This request doesn't really depend on my current session. There's not a lot in my current session that is going to impact this particular request that we have. So, even though it's adding that as context, it's just going to say, okay, I'm going to write some Python code that's going to fetch this hourly data. So, it's now imported requests and pandas, and it's identified the latitude and longitude coordinates for New York City and reached out to this OpenMeteo weather API endpoint with this latitude and longitude value, a date range, and it's asking for a few different values from this sort of hourly report, temperature, precipitation, wind speed, and then we've got the time zone defined here.

This is really nice, right? I didn't have to write any of this by hand. I could have written this. I can easily review it here, and I can see this looks like what I would have probably done if I would have gone right through the documentation and put this together. There's nothing in here that appears to be off or egregious to me. This looks like it should work.

And I can come in and say, okay, let's actually run this data. And you'll notice that this ran inside of my active console. So, I can now see that I have this weather data that has come from this API, and it's returning valid values. I've got temperature here. I've got precipitation. I've got wind speed. So, I've got what I want, or it looks like I have what I want from this dataset here, which is great. This gives me something that I can start to work on.

So, now that we have that, we could spend some time exploring it a little bit further here. If we wanted to, we could say, like, help us explore with visualization. And this can generate code that's going to make a plot, and the plot's going to show up here inside of my IDE.

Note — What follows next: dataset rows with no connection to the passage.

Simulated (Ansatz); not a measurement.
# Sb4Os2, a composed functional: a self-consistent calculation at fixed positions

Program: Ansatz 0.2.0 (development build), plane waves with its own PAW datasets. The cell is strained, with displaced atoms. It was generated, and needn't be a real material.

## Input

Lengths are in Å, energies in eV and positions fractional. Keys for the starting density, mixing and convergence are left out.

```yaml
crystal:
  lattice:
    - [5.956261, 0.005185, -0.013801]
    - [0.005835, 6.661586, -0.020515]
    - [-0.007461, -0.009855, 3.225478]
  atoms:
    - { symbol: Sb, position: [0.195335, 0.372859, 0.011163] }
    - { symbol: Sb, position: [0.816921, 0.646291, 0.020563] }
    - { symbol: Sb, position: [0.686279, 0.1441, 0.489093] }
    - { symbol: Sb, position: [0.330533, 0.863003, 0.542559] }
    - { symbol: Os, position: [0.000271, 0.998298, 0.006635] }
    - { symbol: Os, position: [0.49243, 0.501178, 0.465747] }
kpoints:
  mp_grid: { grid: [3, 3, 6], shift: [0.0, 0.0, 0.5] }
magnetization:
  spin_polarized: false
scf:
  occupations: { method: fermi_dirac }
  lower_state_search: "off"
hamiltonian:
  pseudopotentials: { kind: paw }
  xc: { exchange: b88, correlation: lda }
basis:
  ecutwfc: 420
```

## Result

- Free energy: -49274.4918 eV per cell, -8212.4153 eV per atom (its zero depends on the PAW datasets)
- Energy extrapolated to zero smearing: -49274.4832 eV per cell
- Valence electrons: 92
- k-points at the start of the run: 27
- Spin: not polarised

It says, okay, you don't seem to have Seaborn or Matplotlib. Do you want to install those? I can choose which level of permission I want to give this. We'll say this is okay. It'll pop open here. I'm using UV to manage my Python environment. So, this will use UV to make sure these packages are available here in this environment. Once this is done, Positron Assistant recognizes, okay, it looks like those packages were installed. This looks like, yep, Seaborn was installed successfully. Matplotlib was installed successfully. Now, let's run this visualization code again, and we'll get this resulting visualization that will appear here inside of our viewer pane in just a moment.

So, this becomes a really powerful way to quickly interact with and explore new data or existing data, right? We could do the same thing with the TRIPS data inside of Databricks. Here, we're doing it with this data that we've queried from this API, but it gives us a very nice iterative way to sort of work through our data in real time, and here's our plot here. And so, we've got this nice plot that shows temperature across the month, precipitation across the month, wind speed across the month. So, a really nice sort of laid out collection of plots here to understand the data that we're looking at. And I didn't have to open a separate window. All this is rendering inside of Positron.

Joining weather data to taxi trips

Now, if we look back at our TRIPS data, which we've got pulled open here, we can see that these pickup times and drop-off times are from 2016, right? So, this 2023 data that we just queried isn't going to help us here. We're going to need data back from 2016.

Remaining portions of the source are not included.